The balance of the average 401(k) account reached a record of nearly $90,000 last year. On the other hand, Fidelity Investments’ annual snapshot of the plans it provides provoked concern that more than a third of workers cashed out their retirement savings when they changed jobs.
The rebound in 401(k) accounts provided by Fidelity, the nation’s second-largest retirement plan administrator, continued the turnaround from March 2009, when the average was $46,200. For those nearing retirement of at least age 55, the average nest egg totaled $165,200.
Much of the growth in balances came from the stock markets, which hit records last year, with 22 percent due to employee contributions and matches from employers.
Among those draining their 401(k) accounts, workers 39 or younger were most likely to take that step, with 41 percent doing so. Taking the money, which averaged $16,000, might help them meet short-term needs, but workers lose out on years of investment gains.
The effect on retirement was illustrated by an example Fidelity provided.
The cost to a 30-year-old removing $16,000 from retirement savings would be $471 per month, assuming 26 years of retirement that begins at 67.
Fidelity noted that cashing out a 401(k) balance would also mean paying $4,800 in taxes and penalties, leaving $11,200.
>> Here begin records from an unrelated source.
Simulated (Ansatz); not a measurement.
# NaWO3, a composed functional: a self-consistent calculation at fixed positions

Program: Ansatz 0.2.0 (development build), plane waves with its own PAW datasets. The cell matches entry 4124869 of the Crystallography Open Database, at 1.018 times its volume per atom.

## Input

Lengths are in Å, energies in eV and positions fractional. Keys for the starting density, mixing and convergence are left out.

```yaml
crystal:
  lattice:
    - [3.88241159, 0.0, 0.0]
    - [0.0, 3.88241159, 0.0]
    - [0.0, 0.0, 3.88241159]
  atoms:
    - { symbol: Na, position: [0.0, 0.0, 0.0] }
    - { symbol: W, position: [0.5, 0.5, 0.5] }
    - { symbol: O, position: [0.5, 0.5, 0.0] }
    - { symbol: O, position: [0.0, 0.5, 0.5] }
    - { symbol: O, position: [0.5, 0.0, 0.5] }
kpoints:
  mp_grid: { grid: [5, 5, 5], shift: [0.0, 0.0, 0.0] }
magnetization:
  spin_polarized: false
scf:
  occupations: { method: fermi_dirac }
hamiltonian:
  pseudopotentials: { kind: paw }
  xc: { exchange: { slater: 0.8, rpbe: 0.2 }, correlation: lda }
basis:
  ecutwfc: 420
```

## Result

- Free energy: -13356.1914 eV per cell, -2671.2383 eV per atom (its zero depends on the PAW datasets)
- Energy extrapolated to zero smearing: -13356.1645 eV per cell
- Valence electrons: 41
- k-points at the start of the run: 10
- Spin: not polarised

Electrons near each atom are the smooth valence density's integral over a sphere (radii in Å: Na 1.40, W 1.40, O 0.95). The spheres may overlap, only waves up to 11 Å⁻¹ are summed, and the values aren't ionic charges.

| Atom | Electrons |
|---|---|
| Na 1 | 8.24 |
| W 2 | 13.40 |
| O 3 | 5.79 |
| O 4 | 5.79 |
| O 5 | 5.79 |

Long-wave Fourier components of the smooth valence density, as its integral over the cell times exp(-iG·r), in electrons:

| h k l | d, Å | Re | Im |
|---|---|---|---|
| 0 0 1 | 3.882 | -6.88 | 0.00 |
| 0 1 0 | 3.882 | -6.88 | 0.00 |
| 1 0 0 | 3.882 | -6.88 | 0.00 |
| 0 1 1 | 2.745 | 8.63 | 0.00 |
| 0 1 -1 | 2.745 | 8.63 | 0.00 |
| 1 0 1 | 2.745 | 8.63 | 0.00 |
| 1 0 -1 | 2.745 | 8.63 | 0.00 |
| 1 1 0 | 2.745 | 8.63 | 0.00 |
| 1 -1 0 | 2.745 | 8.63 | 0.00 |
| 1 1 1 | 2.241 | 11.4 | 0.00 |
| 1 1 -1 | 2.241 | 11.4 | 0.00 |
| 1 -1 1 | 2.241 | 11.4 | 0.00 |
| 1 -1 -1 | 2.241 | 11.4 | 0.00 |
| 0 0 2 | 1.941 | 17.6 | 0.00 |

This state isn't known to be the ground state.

“People with a 401(k) who change jobs have a critical decision to make: take the quick cash, or keep the balance in their existing plan or roll it over into another tax-advantaged account, two options that may provide them considerable income in retirement,” said James MacDonald, president of Workplace Investing at Fidelity, in a statement.
“Fidelity knows this decision isn’t easy…. we urge all investors – especially young savers with years of potential investment gains – to keep their 401(k) savings working for them….
Better options for workers switching jobs are leaving the money in the previous employer’s retirement plan or rolling it over into an account at the new workplace or into an IRA.